Some years ago when we were weighing up the pros and cons of making bigt bale silage for the first time, a neighbour advised us to give it a try, but to remember there's no magic in the black plastic bags: the silage we got out would be only as good as the raw ingredients, the grass, we put in.

Sound advice, and a principle which applies to so much in farming, food and life in general.

Spring work on the farm is very much involved with preparing the raw ingredients: ploughing, sowing weeding cereal and vegetable crops; harrowing, rolling and fertilizing grass for hay and silage.

In country churches, traditional Rogationtide services are held to bless the land, livestock and work of the farmer in anticipation of the harvest.

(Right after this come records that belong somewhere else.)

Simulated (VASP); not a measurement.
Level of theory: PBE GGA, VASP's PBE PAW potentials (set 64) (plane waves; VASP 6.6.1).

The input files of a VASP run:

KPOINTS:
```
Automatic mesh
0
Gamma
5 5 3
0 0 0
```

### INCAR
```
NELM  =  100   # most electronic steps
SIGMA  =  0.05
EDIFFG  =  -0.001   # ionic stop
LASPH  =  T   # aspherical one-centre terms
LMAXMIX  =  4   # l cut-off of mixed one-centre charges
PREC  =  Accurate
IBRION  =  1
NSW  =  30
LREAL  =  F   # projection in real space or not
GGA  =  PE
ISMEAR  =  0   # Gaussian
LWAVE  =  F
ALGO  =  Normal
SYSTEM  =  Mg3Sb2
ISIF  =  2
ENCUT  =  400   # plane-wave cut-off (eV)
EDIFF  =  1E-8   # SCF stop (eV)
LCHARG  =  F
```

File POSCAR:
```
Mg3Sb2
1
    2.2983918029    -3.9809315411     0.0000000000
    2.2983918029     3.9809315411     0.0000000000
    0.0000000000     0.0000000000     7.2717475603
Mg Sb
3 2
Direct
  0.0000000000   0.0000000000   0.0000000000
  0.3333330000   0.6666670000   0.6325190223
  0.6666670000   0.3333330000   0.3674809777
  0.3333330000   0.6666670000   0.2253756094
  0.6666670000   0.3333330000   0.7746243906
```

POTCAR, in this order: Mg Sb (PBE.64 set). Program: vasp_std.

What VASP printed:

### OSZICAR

In parts of the West Country, another springtime tradition involved Whitsun cheese rolling competitions held on the village green to reaffirm the tenants' rights to graze their stock on the village common.

While there's no history of this in Cumbria, the right to graze sheep on the open fell common remains as important to the Lakeland hill farmer to day as it was to tenants in the Middle Ages. In those days shepherds would migrate with their flocks to spend the summer in huts, or sheils, on the hillside, returning to the farm in time for the harvest.

With lambing time now over, flocks of Herdwicks, Roughs and Swales; ewes with a single lambs, have returned to their hefts on the fells, but this Whitsun will see human migration of a different sort.

Old Lakeland farmsteads and villages will be repopulated by folk returning to summer in second homes, and to exercise their right to roam on the open commons. Meanwhile, farmers with in-bye fields safely shut up for hay and silage, and lambing sheds returned to the busy comings and goings of nesting sparrows and swallows, can turn their attention to other jobs such as attending the farmers' markets.